The NPA therefore provides a narrow antitrust exemption for two or more newspapers to enter into a "Joint Operating Arrangement" if the Attorney General determines that not more than one of the newspapers is other than a failing newspaper and that the arrangement will "effectuate the policy and purposes of the Act." A "failing newspaper" is defined as "a newspaper publication which, regardless of its ownership or affiliations, is in probable danger of financial failure." 15 U.S.C. §1802(5). The policy of the NPA is stated at 15 U.S.C. §1801, as follows:
In the public interest of maintaining a newspaper press editorially and reportorially independent and competitive in all parts of the United States, it is hereby declared to be the public policy of the United States to preserve the publication of newspapers in any city, community or metropolitan area where a joint operating arrangement has been heretofore entered into because of economic distress or is hereafter effected in accordance with the provisions of this chapter.

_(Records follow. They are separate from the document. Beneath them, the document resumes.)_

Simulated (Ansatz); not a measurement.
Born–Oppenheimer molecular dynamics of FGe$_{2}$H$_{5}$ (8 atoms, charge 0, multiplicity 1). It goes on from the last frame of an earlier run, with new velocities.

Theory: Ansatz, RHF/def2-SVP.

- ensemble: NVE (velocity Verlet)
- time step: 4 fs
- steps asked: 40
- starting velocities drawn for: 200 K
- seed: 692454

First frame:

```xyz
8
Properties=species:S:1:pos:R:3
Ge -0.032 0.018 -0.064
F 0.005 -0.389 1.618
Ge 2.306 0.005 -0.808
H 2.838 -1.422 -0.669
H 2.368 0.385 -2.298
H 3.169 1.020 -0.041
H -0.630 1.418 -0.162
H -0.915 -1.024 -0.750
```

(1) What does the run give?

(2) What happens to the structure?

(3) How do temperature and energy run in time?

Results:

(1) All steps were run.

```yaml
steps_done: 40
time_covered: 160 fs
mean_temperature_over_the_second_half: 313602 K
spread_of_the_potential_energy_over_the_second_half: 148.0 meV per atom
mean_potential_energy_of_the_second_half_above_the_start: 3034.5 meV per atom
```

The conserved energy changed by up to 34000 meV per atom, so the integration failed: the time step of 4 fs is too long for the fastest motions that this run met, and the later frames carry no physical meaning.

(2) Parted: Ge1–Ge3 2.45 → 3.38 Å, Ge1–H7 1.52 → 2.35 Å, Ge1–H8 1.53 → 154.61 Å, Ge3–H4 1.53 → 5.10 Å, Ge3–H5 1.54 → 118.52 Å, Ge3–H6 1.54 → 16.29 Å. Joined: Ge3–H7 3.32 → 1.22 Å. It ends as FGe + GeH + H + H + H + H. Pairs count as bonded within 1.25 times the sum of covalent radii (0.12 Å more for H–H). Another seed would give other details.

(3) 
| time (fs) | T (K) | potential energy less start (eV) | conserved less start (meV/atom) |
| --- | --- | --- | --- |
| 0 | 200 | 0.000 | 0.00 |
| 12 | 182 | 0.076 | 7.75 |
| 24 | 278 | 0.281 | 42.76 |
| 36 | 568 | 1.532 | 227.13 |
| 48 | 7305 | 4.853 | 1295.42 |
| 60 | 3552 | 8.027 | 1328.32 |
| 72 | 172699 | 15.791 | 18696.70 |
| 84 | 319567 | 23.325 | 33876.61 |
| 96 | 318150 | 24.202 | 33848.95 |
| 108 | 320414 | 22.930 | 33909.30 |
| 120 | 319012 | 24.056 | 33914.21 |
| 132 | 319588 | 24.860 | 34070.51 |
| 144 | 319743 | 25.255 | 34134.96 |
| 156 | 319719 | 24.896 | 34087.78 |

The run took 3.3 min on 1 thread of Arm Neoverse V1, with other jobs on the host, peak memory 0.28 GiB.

As for the purpose of the NPA, Congress intended the exemption to be available only when a metropolitan area was faced with the actual near-closure of a newspaper, as opposed to the threatened closure due to mere losses: "[I]t is beyond question that the purpose of the NPA is to prevent the closure of the ailing newspaper." Committee for an Independent P-I v. Hearst Corp., 704 F.2d 467, 480 (9th Cir.), cert. denied, 464 U.S. 892 (1983) ("Hearst") (citing legislative record) (emphasis in original). Congress recognized that commercial competition between newspapers should be sacrificed only if "demonstrably essential to prevent a newspaper failure and to promote editorial and reportorial competition." 116 Cong. Rec. 23148 (statement of Rep. McCulloch).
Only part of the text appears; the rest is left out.